Review of Wendy Nikel, “Around a World in Ninety-Six Hours”, Analog Science Fiction and Fact January/February (2020): 145–151 (print) – Purchase Here. Reviewed by John Atom.
Polly Wynne is on a scientific mission on Venus, while her brother, Casper Wynne, is on a similar mission millions of miles away on Mars. Fueled by a healthy dose of sibling rivalry, the two place a friendly wager: whoever can complete a full revolution around their respective planets the fastest wins a free dinner. While the first 24 hours look very promising for both parties, the excitement does not last long. A violent wind storm knocks Casper’s communications out and leaves Polly uncertain of his fate. Polly must now use every tool in her arsenal to figure out a way to help her brother.

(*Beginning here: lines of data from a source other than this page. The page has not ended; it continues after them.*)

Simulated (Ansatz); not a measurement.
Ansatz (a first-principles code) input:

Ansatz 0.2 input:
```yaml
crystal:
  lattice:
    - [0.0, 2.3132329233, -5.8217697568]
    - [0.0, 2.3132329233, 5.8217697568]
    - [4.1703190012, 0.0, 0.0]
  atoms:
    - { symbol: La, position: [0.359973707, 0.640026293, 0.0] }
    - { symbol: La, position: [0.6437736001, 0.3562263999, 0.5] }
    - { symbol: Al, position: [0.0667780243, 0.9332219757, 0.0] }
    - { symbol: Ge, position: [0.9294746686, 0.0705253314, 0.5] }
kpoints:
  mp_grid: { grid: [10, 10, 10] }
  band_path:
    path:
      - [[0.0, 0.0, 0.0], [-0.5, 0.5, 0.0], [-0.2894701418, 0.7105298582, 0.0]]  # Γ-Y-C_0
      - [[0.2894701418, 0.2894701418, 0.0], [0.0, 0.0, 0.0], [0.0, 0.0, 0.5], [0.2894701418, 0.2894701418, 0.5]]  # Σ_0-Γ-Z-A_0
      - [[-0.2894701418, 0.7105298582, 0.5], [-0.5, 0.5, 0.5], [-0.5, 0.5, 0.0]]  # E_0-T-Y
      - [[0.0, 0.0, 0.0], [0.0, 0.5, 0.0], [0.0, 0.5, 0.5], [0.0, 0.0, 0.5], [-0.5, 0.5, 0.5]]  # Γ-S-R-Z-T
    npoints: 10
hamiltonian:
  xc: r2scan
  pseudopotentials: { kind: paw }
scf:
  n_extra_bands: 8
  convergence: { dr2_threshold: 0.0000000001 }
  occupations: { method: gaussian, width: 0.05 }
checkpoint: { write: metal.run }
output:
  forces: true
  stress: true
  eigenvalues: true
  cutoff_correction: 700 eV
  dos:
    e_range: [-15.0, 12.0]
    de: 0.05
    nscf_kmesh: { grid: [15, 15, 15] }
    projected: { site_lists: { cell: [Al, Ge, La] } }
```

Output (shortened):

The story was more or less a middle-of-the-road piece for me: an interesting premise (e.g. flying airship on Venus) brought down by a not so interesting execution. The author structures the plot cleverly enough to maintain a well-balanced thread of suspense throughout the story, keeping the stakes high until the very end. On the other hand, I found the prose clunky and filled with unnecessary exposition. I can’t help but think that another round of editing would have benefited this story greatly.
Lastly, I’ve never been one to nitpick the science in science fiction, but there are a few things here that might make the reader raise an eyebrow or two. For instance, why did the Mars rover have to resort to Morse code to send its distress signal? If the mic was broken, couldn’t they have send a written message? Or shouldn’t the rover have a dedicated — and separately powered — SOS system? The use of Morse code instead does not seem sufficiently justified.